Teaching Computers How to Forget

I've written about the death of ephemeral conversation, the rise of wholesale surveillance, and the electronic audit trail that now follows us through life. Viktor Mayer-Schönberger, a professor in Harvard's JFK School of Government, has noticed this too, and believes that computers need to forget.

Why would we want our machines to "forget"? Mayer-Schönberger suggests that we are creating a Benthamist panopticon by archiving so many bits of knowledge for so long. The accumulated weight of stored Google searches, thousands of family photographs, millions of books, credit bureau information, air travel reservations, massive government databases, archived e-mail, etc., can actually be a detriment to speech and action, he argues.

"If whatever we do can be held against us years later, if all our impulsive comments are preserved, they can easily be combined into a composite picture of ourselves," he writes in the paper. "Afraid how our words and actions may be perceived years later and taken out of context, the lack of forgetting may prompt us to speak less freely and openly."

In other words, it threatens to make us all politicians.

In contrast to omnibus data protection legislation, Mayer-Schönberger proposes a combination of law and software to ensure that most data is "forgotten" by default. A law would decree that "those who create software that collects and stores data build into their code not only the ability to forget with time, but make such forgetting the default." Essentially, this means that all collected data is tagged with a new piece of metadata that defines when the information should expire.

In practice, this would mean that iTunes could only store buying data for a limited time, a time defined by law. Should customers explicitly want this time extended, that would be fine, but people must be given a choice. Even data created by users--digital pictures, for example--would be tagged by the cameras that create them to expire in a year or two; pictures that people want to keep could simply be given a date 10,000 years in the future.
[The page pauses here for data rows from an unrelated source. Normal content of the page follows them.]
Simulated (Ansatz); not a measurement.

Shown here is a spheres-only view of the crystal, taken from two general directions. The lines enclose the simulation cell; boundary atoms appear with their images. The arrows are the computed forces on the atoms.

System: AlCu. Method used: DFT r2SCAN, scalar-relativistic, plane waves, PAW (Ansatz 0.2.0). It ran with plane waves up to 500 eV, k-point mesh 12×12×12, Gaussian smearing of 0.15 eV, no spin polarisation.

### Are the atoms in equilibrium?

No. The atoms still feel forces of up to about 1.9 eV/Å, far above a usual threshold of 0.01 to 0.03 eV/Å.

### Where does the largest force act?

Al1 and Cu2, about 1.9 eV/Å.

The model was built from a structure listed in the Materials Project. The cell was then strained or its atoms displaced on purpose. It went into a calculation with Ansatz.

Frank Pasquale also comments on the legal implications implicit in this issue. And Paul Ohm wrote a note titled "The Fourth Amendment Right to Delete":

For years the police have entered homes and offices, hauled away filing cabinets full of records, and searched them back at the police station for evidence. In Fourth Amendment terms, these actions are entry, seizure, and search, respectively, and usually require the police to obtain a warrant. Modern-day police can avoid some of these messy steps with the help of technology: They have tools that duplicate stored records and collect evidence of behavior, all from a distance and without the need for physical entry. These tools generate huge amounts of data that may be searched immediately or stored indefinitely for later analysis. Meanwhile, it is unclear whether the Fourth Amendment’s restrictions apply to these technologies: Are the acts of duplication and collection themselves seizure? Before the data are analyzed, has a search occurred?

EDITED TO ADD (6/14): Interesting presentation earlier this year by Dr. Radia Perlman that represents some work toward this problem. And a counterpoint.

Posted on May 16, 2007 at 6:19 AM • 33 Comments

Comments

kybMay 16, 2007 7:09 AM

Personal data should belong to the individual that it's about, not to whatever organisation has compiled it.

People want to be able to store everything about themselves, but it should be theirs to determine what parts of it get shared with who.

This is one reason OpenId is good, it lets the user take complete control of authentication, and share that appropriately.

DwangoMay 16, 2007 7:15 AM

If copyright law can stipulate that I may not copy information even though doing so does not actually deprive the copyright owner of anything tangible (i.e., even though it's not theft), then certainly, copying or acquisition of data by the police should be treated as a seizure as well: either copying is a significant act, or it is not.

That being said, I'm not convinced that this is *always* a good idea. In the example of cameras, for example, would the author also say that "traditional" photos taken on film should be required to self-destruct after a year or two? Of course not. I can understand and agree that when someone uploads digital photos to a service such as Flickr, they should get an expiry date unless the user says otherwise, but the camera itself should not enforce this.

Toby StevensMay 16, 2007 7:18 AM

"If whatever we do can be held against us years later... the lack of forgetting may prompt us to speak less freely and openly."

This is possibly the most persuasive argument I've yet heard against that old lie "if you have nothing to hide, then you have nothing to fear". After all, who wants to end up as a politician?

clive RobinsonMay 16, 2007 7:47 AM

Once upon a time the law required you to keep certain information for atleast seven years.

Why must we keep anything longer than the law requires?

The answer these days appears to be,

"because we can"

Am I the only person who finds this a strange reason for doing something that entails a great deal of expense?

Victor WagnerMay 16, 2007 7:55 AM

This idea have one huge implication - future historicans and archeologists would be unable to tell anything about our times. It would lead to some Orwellian society where history can be easily rewritten according current political needs.

Nobody would be able to disapprove some mass-media or goverment inspired legends about past, because every bit of evidence would be expired and forgotten.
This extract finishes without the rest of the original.